The Nolan series features a man formerly a man associated with the mob, though reluctantly, now trying to go straight with a restaurant in the Quad Cities on the Mississippi River. Things are going along nicely until Cole Comfort and his dim son catch up with him. They hold him resposible for some of their serious bad luck.

To fully appreciate Cole you have reach back to William Falkner and Erskine Caldwell. Outwardly he's something of a stereotype hayseed, right down to his flannel shirts and bib overalls. But he's hard to peg, as one of his early victims learns. She wonders about a man who says "ain't" then a few sentences later uses the word "conduit." Go figure.

Cole Comfort is one of the great bad guys of hardboiled fiction. A man who has used his family to help him run every kind of scam, con and robbery you see on those WANTED posters in the post office. And not a sentimentalist. Oh, no. If he has to lose a loved one in the process of getting what he wants so be it.

Son Lyle is a twenty-three year old pretty boy who is in effect his father's robot. He doesn't want to kill anybody but just as the book opens he's about to off his sixth victim. He has flashes of remorse but they don't last longer than any of his other thoughts, around thirty seconds.

In broadstroke the story is a confrontation between Nolan and the Comforts. They are nasty sumbitches and make some of the mob men who tried to kill Nolan years earlier seem like nice guys.

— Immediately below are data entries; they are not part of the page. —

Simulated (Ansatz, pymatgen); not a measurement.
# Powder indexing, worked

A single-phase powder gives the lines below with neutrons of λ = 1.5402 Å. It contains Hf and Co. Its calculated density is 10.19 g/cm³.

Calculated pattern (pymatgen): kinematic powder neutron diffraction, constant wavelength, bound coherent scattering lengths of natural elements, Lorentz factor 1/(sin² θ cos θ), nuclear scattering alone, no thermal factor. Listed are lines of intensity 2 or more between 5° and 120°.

What makes the book memorable is its successful balance of hard boiled suspense and wit. No easy task. Nolan is just detached enough to function as a mercenary when he goes after the Comforts for kidnapping his woman (Collins partially modeled him after Lee Van Cleef) but believable enough to really care about her. Collins' description of their relationship is winning and unique.

But the Comforts take the book. Loathsome as they are--Cole is a combination of Bubba and Richard Speck--you can't look away no matter how grotesque they become. Most of the Comfort scenes have me smiling all the way through. Several have me laughing out loud.

Spree is pure twisty pleasure and a major book in Collins' career.

4 comments:

Randy Johnson said...

I've just begun to try to find this series, ordering FLYPAPER from a used book site. they are kind of pricey so it's slow going.

It would be nice to see someone put out a new set of the Nolans. My interest was peaked by HCC'ss issue of the first two in TWO FOR THE MONEY.

Matt Paust said...

You sold me! I've just received three of his novels - two in the Heller series and The Last Quarry - and I know I will especially appreciate SPREE because I learned to write news stories at what is now the Quad-City Times. Great location for news hounds.

RJR said...

My favorite Nolan book, Ed.

RJR

Anonymous said...

this was one of the best heist novels I read. Whether he ever brings back Nolan or not, it would be nice if Collins returned to the "caper" novel.